The Connection Between HBCUs and Negro Spirituals


Negro spirituals are a type of folk genre that was born during the enslavement of African Americans. African culture and the Great Englightenment heavily influenced Black spirituals. Negro spirituals were a way for enslaved African Americans to remain connected to their African ancestry and culture while embracing aspects of their new reality. Once the enslaved population was free, the negro spiritual continued, mainly because of the different singing groups at various HBCUs.

The Fisk Jubilee Singers were a popular singing group at Fisk University who preserved the tradition of ‘slave songs’ or spirituals as we know them today. The group was formed in 1871 and toured the country and internationally to raise money for the University. Unfortunately, many Black Americans associated Negro spirituals with slavery. Therefore, they believed they should remain in the past. Still, the Jubilee singers convinced many Black Americans and much of the world that spirituals were vital for African American history and should be preserved. The Fisk Jubilee singers continue the tradition of singing spirituals to this day.

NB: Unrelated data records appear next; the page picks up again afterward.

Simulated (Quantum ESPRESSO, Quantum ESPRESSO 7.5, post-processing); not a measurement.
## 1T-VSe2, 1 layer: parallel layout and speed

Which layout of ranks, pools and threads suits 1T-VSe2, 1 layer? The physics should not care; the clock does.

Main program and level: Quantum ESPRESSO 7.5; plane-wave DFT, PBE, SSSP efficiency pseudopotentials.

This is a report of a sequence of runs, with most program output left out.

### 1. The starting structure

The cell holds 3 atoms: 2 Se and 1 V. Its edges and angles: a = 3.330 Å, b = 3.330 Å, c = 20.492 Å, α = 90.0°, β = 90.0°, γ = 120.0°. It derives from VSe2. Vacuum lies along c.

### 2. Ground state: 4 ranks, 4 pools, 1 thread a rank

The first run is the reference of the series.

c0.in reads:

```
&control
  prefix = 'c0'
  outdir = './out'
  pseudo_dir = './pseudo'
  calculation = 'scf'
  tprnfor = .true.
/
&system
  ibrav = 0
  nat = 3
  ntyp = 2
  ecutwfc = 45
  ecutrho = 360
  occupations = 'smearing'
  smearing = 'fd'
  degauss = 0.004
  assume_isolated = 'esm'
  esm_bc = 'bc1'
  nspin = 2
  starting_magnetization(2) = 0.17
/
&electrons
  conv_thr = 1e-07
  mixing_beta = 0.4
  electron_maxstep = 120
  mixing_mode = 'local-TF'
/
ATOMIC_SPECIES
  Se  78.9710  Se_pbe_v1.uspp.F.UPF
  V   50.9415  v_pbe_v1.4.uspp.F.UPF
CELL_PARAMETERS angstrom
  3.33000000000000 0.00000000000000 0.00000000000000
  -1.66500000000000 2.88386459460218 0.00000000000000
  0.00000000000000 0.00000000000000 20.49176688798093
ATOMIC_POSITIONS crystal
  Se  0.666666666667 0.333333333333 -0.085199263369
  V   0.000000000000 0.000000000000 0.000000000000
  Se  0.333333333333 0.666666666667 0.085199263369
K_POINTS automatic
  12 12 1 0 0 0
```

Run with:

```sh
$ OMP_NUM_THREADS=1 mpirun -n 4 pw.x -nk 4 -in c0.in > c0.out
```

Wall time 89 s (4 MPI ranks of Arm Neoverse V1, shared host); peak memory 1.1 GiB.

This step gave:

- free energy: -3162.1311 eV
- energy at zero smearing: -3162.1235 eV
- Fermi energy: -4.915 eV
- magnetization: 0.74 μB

The Hampton singers were another HBCU singing group formed in 1873 who toured the country and abroad singing negro spirituals to raise money for Hampton University. The Jubilee and Hampton singers preserved a connection between African Americans and the tradition of slave songs. However, they were unique as they did not perform a minstrelsy of African American music. Instead, they sincerely presented Negro Spirituals as an essential part of American history and culture.


The Jubilee Singers and Hampton singers were the first groups to perform spirituals in concert halls. Because of them, classical composers further arranged spirituals, and classically trained singers included spirituals in their repertoires, and their spotlight in large concert halls continued.